The King who Learnt from a Mango Tree

From Boddhinaya by Ajahn Chah

apple tree

For one who is practising with awareness, it isn’t necessary to have someone to advise and teach all that much to be able to see and understand. An example is the case of the Buddha who, in a previous life, was King Mahājanaka. He didn’t need to study very much. All he had to do was observe a mango tree.

One day, while visiting a park with his retinue of ministers, from atop his elephant, he spied some mango trees heavily laden with ripe fruit. Not being able to stop at that time, he determined in his mind to return later to partake of some. Little did he know, however, that his ministers, coming along behind, would greedily gather them all up; that they would use poles to knock them down, beating and breaking the branches and tearing and scattering the leaves.

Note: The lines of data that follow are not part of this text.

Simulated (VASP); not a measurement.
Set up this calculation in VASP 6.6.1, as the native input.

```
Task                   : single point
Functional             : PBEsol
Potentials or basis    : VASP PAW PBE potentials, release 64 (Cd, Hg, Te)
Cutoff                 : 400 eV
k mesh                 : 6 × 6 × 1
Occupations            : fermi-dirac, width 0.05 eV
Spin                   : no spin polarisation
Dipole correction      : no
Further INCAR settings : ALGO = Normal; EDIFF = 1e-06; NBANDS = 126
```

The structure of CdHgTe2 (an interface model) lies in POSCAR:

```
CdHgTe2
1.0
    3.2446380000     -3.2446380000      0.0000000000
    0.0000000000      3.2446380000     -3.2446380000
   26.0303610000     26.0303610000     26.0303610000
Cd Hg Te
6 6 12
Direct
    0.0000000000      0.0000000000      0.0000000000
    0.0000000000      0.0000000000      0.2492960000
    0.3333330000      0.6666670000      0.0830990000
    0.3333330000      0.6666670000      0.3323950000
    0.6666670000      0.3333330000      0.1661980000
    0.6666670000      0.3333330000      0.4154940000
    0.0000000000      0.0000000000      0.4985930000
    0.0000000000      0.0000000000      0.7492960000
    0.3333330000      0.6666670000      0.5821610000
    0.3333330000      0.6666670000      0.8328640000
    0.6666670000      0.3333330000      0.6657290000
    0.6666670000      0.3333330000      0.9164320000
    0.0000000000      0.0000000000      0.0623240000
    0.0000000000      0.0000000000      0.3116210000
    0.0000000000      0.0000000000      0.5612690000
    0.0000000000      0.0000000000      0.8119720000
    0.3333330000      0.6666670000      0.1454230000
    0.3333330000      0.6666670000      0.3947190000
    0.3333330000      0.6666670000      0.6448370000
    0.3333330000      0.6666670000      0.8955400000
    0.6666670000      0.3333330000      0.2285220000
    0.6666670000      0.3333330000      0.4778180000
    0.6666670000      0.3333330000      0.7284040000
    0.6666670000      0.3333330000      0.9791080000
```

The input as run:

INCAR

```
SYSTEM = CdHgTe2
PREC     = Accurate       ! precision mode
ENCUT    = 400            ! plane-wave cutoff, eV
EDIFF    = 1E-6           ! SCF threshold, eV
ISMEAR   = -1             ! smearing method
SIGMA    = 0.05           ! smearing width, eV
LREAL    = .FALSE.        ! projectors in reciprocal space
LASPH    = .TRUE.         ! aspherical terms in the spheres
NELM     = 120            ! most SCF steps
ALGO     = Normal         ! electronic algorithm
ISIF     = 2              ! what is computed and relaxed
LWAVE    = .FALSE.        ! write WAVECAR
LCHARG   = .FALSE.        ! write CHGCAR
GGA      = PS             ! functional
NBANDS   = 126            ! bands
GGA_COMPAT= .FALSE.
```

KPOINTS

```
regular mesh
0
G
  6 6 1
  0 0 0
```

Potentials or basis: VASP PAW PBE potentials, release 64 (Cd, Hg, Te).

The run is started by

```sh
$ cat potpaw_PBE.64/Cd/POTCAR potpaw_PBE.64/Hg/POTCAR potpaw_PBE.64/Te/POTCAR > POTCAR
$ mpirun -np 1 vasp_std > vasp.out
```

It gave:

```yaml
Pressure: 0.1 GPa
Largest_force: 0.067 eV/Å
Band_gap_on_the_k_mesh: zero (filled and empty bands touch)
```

Returning in the evening to the mango grove, the king, already imagining in his mind the delicious taste of the mangoes, suddenly discovered that they were all gone, completely finished! And not only that, but the branches and leaves had been thoroughly thrashed and scattered.

The king, quite disappointed and upset, then noticed another mango tree nearby with its leaves and branches still intact. He wondered why. He then realized it was because that tree had no fruit. If a tree has no fruit nobody disturbs it and so its leaves and branches are not damaged. This lesson kept him absorbed in thought all the way back to the palace: ‘It is unpleasant, troublesome and difficult to be a king. It requires constant concern for all his subjects. What if there are attempts to attack, plunder and seize parts of his kingdom?’ He could not rest peacefully; even in his sleep he was disturbed by dreams.

He saw in his mind, once again, the mango tree without fruit and its undamaged leaves and branches. ‘If we become similar to that mango tree,’ he thought, ‘our “leaves” and “branches” too, would not be damaged.’

In his chamber he sat and meditated. Finally, he decided to ordain as a monk, having been inspired by this lesson of the mango tree. He compared himself to that mango tree and concluded that if one didn’t become involved in the ways of the world, one would be truly independent, free from worries or difficulties. The mind would be untroubled. Reflecting thus, he ordained.

From then on, wherever he went, when asked who his teacher was, he would answer, ‘a mango tree.’ He didn’t need to receive much teaching. A mango tree was the cause of his Awakening to the opanayiko dhamma, the teaching leading inwards. And with this Awakening, he became a monk, one who has few concerns, is content with little, and who delights in solitude. His royal status given up, his mind was finally at peace.

In this story the Buddha was a bodhisattva who developed his practice in this way continuously. Like the Buddha as King Mahājanaka, we, too, should look around us and be observant because everything in the world is ready to teach us.

With even a little intuitive wisdom, we will be able to see clearly through the ways of the world. We will come to understand that everything in the world is a teacher. Trees and vines, for example, can all reveal the true nature of reality. With wisdom there is no need to question anyone, no need to study. We can learn from nature enough to be enlightened, as in the story of King Mahājanaka, because everything follows the way of truth. It does not diverge from truth.